Rovio, the company behind the wildly popular Angry Birds game franchise, is denying claims that it provides user information to government surveillance organizations such as the NSA. The denial follows reports that security documents leaked by Edward Snowden show Rovio has been cooperating with government agencies collecting personal information without search warrants. If government agencies are collecting user data, but Rovio isn't cooperating, where is the weak point in the information chain?
Angry Birds: We're not helping spies
The documents allege claim that Angry Birds, as well as other mobile device apps, transmit personal information information. Some apps offer up more than what type of smartphone someone has and go so far as to transmit sexual orientation and sexual preferences, according to The Guardian.
"We do not collaborate, collude, or share data with spy agencies anywhere in the world," said Rovio Entertainment CEO Mikael Hed. "As the alleged surveillance might be happening through third party advertising networks, the most important conversation to be had is how to ensure user privacy is protected while preventing the negative impact on the whole advertising industry and the countless mobile apps that rely on ad networks."
Mr. Hed is saying if information is being collected, it's coming from in-app advertisers, which happen to be the primary source of revenue for many games, including Angry Birds. He commented,
The alleged surveillance may be conducted through third party advertising networks used by millions of commercial web sites and mobile applications across all industries. If advertising networks are indeed targeted, it would appear that no internet-enabled device that visits ad-enabled web sites or uses ad-enabled applications is immune to such surveillance.

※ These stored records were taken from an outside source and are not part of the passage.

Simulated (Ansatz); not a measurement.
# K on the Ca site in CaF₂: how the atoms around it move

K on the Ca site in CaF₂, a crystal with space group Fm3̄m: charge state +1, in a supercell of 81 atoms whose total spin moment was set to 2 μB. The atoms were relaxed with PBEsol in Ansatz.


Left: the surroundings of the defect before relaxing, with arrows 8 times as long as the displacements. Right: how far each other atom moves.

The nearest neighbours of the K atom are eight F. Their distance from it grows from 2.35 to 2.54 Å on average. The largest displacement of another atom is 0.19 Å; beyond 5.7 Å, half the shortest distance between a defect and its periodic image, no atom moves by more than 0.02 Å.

What isn't clear from Mr. Hed's statement is exactly what information Rovio apps are transmitting from user's devices to the company, and whether or not it is encrypted. The Mac Observer has reached out to Rovio for clarification, but hasn't yet received a response. The company does collect some data anonymously to use for targeted advertising in its apps.
Rovio's published policy states,
On the iOS, Rovio games do not use any specific data, unless explicitly asking for permission to do so. Coarse location based on metadata, such as network IP address, is used to target ads. This prevents, for example, people in Europe getting ads about marketing campaigns in the US.
Other companies, such as Apple, have publicly denied giving the NSA and other agencies direct access to customer information. Earlier this week, Apple CEO Tim Cook denied government agencies have access to company servers, adding "They would have to cart us out in a box for that."
If online advertising companies are the actual target of government spying, the big questions are which agencies are involved, and will app makers continue to use them to generate revenue. Assuming advertising companies are the target, that's a big problem because developers rely on that revenue stream to stay in business. Cutting off the cash flow, no matter how noble the cause, can drive companies out of business.
The upside to the privacy concerns the Snowden documents make is that technology companies and app developers are already looking at ways to improve security to keep prying eyes out, regardless of where those eyes come from: the private sector, or the government.